Andreas   Achenbach

(Cassel, 29 September 1815 - 1 April 1910, Düsselorf)

Andreas AchenbachBorn at Cassel, he began his art education in 1827, in Düsselorf School under Friedrich Wilhelm Schadow at the Düsselorf Academy of Painting. In his early work he followed the pseudo-idealism of the German romantic school, but on removing to Munich in 1835, the stronger influence of Louis Gurlitt turned his talent into new channels, and he became the founder of the German realistic school. Although his landscapes evince too much of his aim at picture-making and lack personal temperament, he is a master of technique, and is historically important as a reformer.

Educated at St Petersburg, he travelled extensively in the Netherlands, Scandinavia and Italy, where he produced many watercolours. His paintings of the European North Sea coasts had considerable influence in Germany; he was regarded as the father of 19th-century German landscape painting.

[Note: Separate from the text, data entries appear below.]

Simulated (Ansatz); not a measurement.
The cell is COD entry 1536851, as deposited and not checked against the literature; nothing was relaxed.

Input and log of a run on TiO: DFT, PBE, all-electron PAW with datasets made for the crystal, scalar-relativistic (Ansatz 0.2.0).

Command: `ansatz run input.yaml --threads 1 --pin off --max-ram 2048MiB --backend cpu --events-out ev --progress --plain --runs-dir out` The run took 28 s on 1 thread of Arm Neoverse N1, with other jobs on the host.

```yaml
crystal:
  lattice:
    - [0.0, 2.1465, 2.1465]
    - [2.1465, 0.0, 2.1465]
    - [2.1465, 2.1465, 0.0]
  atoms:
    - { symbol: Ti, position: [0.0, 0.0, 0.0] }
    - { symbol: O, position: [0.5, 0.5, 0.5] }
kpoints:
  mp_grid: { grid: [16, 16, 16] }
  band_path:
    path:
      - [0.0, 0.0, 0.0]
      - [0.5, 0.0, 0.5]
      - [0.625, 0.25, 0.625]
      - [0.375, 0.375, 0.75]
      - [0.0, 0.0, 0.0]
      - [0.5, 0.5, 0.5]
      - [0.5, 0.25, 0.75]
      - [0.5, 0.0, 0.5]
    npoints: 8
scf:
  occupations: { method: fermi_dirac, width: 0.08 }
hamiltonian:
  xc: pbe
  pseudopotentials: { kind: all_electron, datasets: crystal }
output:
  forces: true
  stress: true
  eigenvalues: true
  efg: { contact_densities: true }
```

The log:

A number of his finest works are to be found at the Berlin National Gallery, the New Pinakothek in Munich, and the galleries at Dresden, Darmstadt, Cologne, Düsselorf, Leipzig and Hamburg. His brother, Oswald Achenbach (1827-1905), was born at Düsselorf and received his art education from Andreas. His landscapes generally dwell on the rich and glowing effects of colour which drew him to the Bay of Naples and the neighbourhood of Rome. He is represented at most of the important German galleries of modern art.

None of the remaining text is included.